Sometimes I read non-stop. I pour every ounce of spare time into a book. Somtimes fiction, sometimes non-fiction. For the past week or so I've been consumed by Pearl, a novel by Mary Gordon.
Here is the premise:
A young American woman studying language in Ireland chains herself to the American Embassy. She has not eaten for six weeks. She will not eat, she will not drink, she will not move or be moved. She writes a treatise, explaining what she is doing and why. She wants nothing. She has no demands. She just wants to die.
What brought her to this place? This determination? She wants peace. She wants the peace treaty to end the violence in Ireland. She wants the IRA to stop bombing. But personally, she wants to apologize but feels she is unforgivable. She hurt someone. She feels responsible for his death. She cannot live with this. She says that we have an inherent will to do harm... a tendency that will not go away. She wants people to look at this. Her death, she thinks, will make people look at this.
I understand her point.
Life and death. Most days, there is no immediacy... no urgency. We just don't see it because nothing seems "life or death." Nothing seems to be on the line.
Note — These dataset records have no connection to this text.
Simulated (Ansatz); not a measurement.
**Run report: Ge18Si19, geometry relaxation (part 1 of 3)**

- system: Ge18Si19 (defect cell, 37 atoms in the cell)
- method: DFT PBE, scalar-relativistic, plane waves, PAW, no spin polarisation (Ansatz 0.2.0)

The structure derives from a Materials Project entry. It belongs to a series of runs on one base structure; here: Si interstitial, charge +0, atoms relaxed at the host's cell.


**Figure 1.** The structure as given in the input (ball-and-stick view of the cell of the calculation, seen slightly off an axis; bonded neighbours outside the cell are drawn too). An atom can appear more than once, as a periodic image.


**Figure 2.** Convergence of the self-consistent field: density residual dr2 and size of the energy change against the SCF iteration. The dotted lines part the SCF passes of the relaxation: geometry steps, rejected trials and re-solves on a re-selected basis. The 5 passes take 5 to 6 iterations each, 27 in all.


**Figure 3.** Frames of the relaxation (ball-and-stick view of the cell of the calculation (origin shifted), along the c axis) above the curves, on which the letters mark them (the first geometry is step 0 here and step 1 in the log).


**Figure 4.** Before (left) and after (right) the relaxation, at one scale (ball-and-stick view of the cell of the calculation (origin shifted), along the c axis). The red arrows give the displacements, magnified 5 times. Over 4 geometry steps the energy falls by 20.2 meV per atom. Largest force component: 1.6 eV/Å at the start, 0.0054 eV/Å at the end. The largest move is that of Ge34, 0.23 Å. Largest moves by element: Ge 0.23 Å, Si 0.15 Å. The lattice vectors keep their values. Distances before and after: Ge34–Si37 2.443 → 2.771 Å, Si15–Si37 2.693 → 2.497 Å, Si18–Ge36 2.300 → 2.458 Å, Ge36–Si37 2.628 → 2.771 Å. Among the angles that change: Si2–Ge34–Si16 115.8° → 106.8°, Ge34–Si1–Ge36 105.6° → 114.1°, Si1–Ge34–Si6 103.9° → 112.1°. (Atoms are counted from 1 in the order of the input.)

"No need to think about that now... I've got time. No need to do anything about that now... it can wait."
For me this book was about waking up. Somehow we have to wake up from the notion that we have an interest-bearing savings account... storing up time that we will spend tomorrow, next month, next year, in five years. So why sit today when i'm tired and I don't feel good. I have time. It can wait.
I started kong'an (koan) interviews two weeks ago. My teacher set a watch down in front of me and asked "What is this? If you say it is a watch, I will say wrong."
I clap my hands together really loud. For three whole seconds my mind is blank. I say "WEIGHT!" as loud as I can.
I have no idea what the right answer is.
But the immediacy of death points to the weight, the gravity of time. When someone is so willing to give it up... to end their life for a cause, we take pause. We start to feel the weight. We start to wonder. We slow down. We forgive. We appreciate.We look at how greedily we hold on to our own lives... how perfectly unwilling we are to give it up for anything. We marvel that someone could be. We look at our lives and the time that we have and we wonder if we are doing enough with it.
Pearl. It is an amazing story... one I wouldn't have read if it wasn't recommended to me.